Since 1972, Omega School has provided individualized basic skills instruction in a supportive and informal atmosphere, and by working cooperatively with other agencies and institutions, has helped thousands of adults prepare for, and obtain a GED/HSED credential. 

Since 1994, Oscar Mireles has been leading the charge at Omega School with this year, April 1 specifically, marking 30 years for Oscar Mireles as Omega School’s executive director/principal. In honor of this very special occasion, Omega School is hosting a “Pearl Anniversary Luncheon” on Monday, April 1, 11:30 a.m.-1 p.m. at the Best Western Premier Park Hotel in downtown Madison.
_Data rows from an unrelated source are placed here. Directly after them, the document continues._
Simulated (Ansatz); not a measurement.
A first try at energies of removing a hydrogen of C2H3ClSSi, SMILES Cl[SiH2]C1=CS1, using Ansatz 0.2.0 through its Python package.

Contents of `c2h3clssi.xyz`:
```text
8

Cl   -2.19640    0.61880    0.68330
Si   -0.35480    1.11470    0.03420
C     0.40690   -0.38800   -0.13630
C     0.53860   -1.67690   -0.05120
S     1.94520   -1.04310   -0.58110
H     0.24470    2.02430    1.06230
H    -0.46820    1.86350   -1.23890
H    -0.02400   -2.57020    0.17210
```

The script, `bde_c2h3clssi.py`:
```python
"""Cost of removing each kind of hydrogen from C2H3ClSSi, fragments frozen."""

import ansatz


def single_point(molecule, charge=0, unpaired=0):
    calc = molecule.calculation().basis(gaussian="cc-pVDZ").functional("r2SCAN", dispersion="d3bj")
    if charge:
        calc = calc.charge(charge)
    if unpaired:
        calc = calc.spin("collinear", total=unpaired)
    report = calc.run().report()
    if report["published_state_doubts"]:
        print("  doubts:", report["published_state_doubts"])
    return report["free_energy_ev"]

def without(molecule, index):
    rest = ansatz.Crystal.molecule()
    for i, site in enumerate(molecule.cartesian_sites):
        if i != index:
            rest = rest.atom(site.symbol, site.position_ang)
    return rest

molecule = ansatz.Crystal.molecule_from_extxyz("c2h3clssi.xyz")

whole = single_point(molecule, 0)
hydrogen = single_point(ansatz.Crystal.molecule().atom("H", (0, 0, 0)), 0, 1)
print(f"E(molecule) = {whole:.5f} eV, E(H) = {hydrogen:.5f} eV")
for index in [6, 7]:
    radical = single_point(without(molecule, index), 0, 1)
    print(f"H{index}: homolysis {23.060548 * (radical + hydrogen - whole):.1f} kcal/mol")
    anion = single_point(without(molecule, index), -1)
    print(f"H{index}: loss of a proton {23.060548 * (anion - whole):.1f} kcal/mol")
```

The master of ceremonies will be Leigh Mills, anchorperson for NBC15 News. The keynote speaker will be Dr. Sagashus Levingston, the founder of the Infamous Mothers brand and an author, speaker, and influencer who holds a Ph.D. from the University of Wisconsin-Madison. The guest speaker will be Alexzandra Shade, the director of TruStage.

“Oscar has tirelessly helped thousands of students find their own unique path to succeed in graduating from Omega School. This will be an exceptional night that will not only recognize Oscar for his 30 years of service, but will also honor other local leaders who have dedicated 30 years or more of service to our community,” Omega School said in a press release announcing the 30th-anniversary event.

Omega School graduation ceremonies are joyous family occasions. (Photo by Martin Jenich Photography)

The event will be held on Monday, April 1, to honor Mireles’ first day at Omega School back in 1994, which was on April 1.

“Mondays are not usually a day where people host big events, but we want to honor that date of April 1, you know, that is a special day,” Mireles says. “So the fact that I started on April 1 is important, and I actually still remember my first day. I remember it was a good day. It foreshadowed a lot of things for me.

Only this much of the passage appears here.